We are sure that you will all be aware of the BREXIT result by now!

The changed VAT landscape will begin to emerge after Article 50 of the Lisbon Treaty has been triggered (which we can expect to happen after the election of the new Prime Minister sometime in October).  There will then be a renegotiation period of up to two years when the UK and the remaining 27 EU member states will agree separation terms and negotiate new compliance trading terms. Until that negotiation is concluded, all existing EU VAT rules will apply to UK businesses and consumers.

Currently, the VAT Act 1994 is an implementation of the EU VAT Directive, on completion of the exit negotiations, the UK will no longer be required to follow the EU VAT Directive; or European Court of Justice Rulings. Instead the UK’s VAT Act will take supremacy. We will have to wait and see whether CJEU rulings will continue to influence UK court decisions.
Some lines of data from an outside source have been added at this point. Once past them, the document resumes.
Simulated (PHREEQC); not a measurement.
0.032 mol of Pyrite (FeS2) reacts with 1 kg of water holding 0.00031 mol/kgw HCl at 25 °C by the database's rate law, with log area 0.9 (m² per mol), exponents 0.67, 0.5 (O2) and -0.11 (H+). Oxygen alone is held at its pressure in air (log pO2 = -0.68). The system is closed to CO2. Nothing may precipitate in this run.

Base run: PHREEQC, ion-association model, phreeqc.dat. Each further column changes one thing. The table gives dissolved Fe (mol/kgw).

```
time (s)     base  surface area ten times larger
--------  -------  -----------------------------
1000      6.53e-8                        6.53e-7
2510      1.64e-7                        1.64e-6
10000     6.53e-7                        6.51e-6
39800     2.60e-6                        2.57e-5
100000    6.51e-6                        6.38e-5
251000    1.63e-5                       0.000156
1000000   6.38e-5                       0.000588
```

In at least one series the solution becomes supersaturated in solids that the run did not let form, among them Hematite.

In addition, the UK will no longer be constrained by the EU VAT Directive on setting its VAT rates. Current EU rules set a minimum 15% standard rate; and only two reduced VAT rates, which must be 5% or higher. This will mean that the UK government can decide VAT rates, for example, on key items that have featured in the news over the past few months, such as domestic fuel and women’s sanitary products.

The biggest changes are to be expected in how sales of goods and services between businesses within the member states are treated; there will be swathes of new compliance that we will, of course, keep you updated with as they happen.